Director Jake Schreier
Staring Nat Wolff, Cara Delevingne, Austin Abrams
Rated M
Score 3/6
A young man and his friends embark upon the road trip of their lives to find the missing girl next door.
If 33 is too old for teen movies, somebody please send me the memo.
Now that attempted joke is out of the way, time to get down to business. Paper Towns is the second movie that I have watched that was adapted from a 2008 novel of the same name written by John Green. Even though I haven’t read any of Green’s novels it should be noted that there are significantly less dying teens then the previous movie adapted from a Green and it seems that the talent pool of twenty-something actors has grown since last year because Cinemasins seemed to be of the opinion that last year the talent pool of twenty-somethings wanting to act in a mainstream movie was on the small side in 2014.

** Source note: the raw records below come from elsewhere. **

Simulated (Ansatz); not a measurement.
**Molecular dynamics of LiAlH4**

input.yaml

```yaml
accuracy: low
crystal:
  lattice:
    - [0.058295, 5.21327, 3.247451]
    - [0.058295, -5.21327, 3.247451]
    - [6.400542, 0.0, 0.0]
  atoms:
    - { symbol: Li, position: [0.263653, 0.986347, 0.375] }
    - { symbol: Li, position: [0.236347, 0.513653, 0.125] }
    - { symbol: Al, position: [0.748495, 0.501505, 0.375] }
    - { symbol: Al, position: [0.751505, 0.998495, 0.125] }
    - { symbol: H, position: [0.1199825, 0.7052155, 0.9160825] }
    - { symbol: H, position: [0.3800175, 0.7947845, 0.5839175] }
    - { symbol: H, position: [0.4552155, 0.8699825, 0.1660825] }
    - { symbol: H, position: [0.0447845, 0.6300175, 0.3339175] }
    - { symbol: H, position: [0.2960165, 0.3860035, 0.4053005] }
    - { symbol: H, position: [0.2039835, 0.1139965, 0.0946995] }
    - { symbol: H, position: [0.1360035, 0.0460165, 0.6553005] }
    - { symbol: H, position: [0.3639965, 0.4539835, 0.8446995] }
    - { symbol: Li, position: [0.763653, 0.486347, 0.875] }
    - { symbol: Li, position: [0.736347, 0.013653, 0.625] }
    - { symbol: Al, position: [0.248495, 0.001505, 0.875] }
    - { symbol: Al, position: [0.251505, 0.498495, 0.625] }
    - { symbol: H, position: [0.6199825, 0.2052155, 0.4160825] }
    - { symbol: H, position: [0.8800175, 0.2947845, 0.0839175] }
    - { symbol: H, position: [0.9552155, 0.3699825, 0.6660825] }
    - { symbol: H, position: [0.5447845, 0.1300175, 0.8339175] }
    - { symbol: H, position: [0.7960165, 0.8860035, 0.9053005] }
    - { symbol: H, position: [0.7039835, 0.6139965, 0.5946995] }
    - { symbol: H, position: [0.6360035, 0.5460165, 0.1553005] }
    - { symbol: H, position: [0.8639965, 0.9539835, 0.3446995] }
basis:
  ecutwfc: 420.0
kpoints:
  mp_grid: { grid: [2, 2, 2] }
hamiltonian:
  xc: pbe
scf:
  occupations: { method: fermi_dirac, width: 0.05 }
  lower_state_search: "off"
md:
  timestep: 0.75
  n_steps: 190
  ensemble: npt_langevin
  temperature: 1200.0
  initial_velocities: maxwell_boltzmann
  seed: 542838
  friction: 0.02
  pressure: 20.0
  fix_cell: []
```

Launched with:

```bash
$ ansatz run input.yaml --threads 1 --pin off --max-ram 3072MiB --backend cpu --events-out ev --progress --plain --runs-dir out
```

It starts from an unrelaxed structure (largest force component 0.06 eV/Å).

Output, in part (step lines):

There has been a lot of talk comparing Paper Towns to John Hughes’ The Breakfast Club. Considering the iconic status of The Breakfast Club probably every single teen-movie and novel for the next forty years is going to pay homage to it in way or another until a creatively bankrupt studio head decides that it’s a good idea to remake it, and to be honest with a mysterious girl next door causing a young man to truly live for the first time there is more of a comparison to be made with Luke Greenfield’s The Girl Next Door from 2004 then with Hughes’ classic. It might be great for a movie to be the ‘next …..’ for ‘Generation ….’ But if Jake Schreier (who has directed a grand total of two feature-length movies) is going to be a director worth a dam, then maybe, just maybe we should let Paper Towns be the next Paper Towns. Though it should be noted that, The Breakfast Club is the second movie that Hughes has directed.
Paper Towns is a watchable movie and Cara Delevingne gave a decent performance but I would say that Austin Abrams gave the standout performance, because I’m still debating with myself if the character of Margo was worth going on the road trip for. But considering the intelligence of teenage boys when it comes to teenage girls the road trip was inevitable.